One of the better lists, I've had the *pleasure* to read. My own list petered out at 21.
Myspace is so 2005.
That reminds me, need to return I, Clavdivs to Netflix to get the next three episodes.
Saw a production of Mac, er, the Scottish play recently.
At the end of Act I, Satan ravished Lady Mac as she knelt, undulating and open-thighed, beneath a giant neon pentagram. And one of the Scottish guys was black, and everybody had guns, and there were helicopters.
Whatever!
"...whilst holding a flagon of Meade."
Whut, no tag? Where's the loue? Wench!
(Kydding!)
And if casting it in 16th Century idiom doesn't demonstrate the vapidity of much of the internet (and damn near all of MySpace), then I don't know what will.
As an aside: I wonder what a similar list from Samuel Taylor Coleridge would read like... then again, given that I'd have to choose between his opium high and low phases, maybe that's not such a good thing to wonder about... :-S
We need twenty five random things from Sir Archy.
Tibore: Your 'aside' is exactly the reason why we don't need a Coleridge page.

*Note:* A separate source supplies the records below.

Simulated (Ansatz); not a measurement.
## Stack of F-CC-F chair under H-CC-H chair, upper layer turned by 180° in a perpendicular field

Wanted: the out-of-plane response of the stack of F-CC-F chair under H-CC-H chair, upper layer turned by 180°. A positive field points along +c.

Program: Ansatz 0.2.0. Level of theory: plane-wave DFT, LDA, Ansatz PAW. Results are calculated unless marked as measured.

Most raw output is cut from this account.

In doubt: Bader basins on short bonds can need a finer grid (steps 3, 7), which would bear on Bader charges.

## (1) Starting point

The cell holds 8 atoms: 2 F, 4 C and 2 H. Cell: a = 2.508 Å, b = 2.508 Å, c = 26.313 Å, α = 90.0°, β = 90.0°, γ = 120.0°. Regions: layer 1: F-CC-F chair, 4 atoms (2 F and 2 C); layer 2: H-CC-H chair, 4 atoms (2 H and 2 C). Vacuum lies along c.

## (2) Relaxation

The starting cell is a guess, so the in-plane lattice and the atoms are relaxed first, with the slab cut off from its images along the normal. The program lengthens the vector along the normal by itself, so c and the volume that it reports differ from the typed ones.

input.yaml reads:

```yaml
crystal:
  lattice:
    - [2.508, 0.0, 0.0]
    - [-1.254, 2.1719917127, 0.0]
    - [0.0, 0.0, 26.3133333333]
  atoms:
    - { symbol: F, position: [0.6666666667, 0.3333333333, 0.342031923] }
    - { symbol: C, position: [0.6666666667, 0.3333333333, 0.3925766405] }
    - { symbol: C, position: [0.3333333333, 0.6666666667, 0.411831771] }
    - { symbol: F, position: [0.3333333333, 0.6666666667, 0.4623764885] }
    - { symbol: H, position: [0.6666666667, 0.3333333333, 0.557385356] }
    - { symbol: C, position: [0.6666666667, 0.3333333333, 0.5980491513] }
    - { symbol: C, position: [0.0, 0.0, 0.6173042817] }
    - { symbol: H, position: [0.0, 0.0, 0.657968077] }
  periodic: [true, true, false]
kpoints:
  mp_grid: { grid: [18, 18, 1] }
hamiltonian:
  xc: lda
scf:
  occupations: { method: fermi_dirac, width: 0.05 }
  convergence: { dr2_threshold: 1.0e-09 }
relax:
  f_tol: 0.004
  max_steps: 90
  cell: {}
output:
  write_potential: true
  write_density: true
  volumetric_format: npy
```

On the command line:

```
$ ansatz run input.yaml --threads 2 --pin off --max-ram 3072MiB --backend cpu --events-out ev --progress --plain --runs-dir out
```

I am amused by Geoffrey Chaucer Hath An Extreme Blog. While it's not had anything new since last fall--political commentary, perhaps?--it's smartly done. If you don't like Middle English, though, you might not be as amused as I.
" John Burgess said...
I am amused by Geoffrey Chaucer Hath An Extreme Blog."
(*Runs over to check it out*)
"Yn how manye dayes doth an Archibshop earne thyn yeerlye wage?
Fynde Ovt.
To try the Prelate paye calculator todaye.
The resultes shal astovnd thee!"
Oh, Holy Jesus, that killed me! ROTFLMAO!
I think the actual blog itself is a bit more than I can handle. I'm okay with a few posts from Sir Archy here - those I love reading - but a continuous torrent of Chaucerian-like "blogging"? That's just a taaaaad to much for me.
You can read Coleridge's lists of 25 random things a day in his Notebooks, a massive effort by Kathleen Coburn.
It seems to be mostly out of print.
Unfortunately an effort mostly written before electronic media, with heroic but alas still inadequate indexing.
Did English swap u and v? I don't happen to know.
Latin used u for both lower case u and v, and V for upper case u and v; at least the Oxford Latin Dictionary does.
The only other being I know of that swaps out the U for a V is the lead singer for the death metal band Behemoth. I forget his name. I can look it up, but I'm to lazy right now. Either way, I think it looks stupid.
Stone carvers prefer V to U. They call two U's a double U and make it W. Makes sense.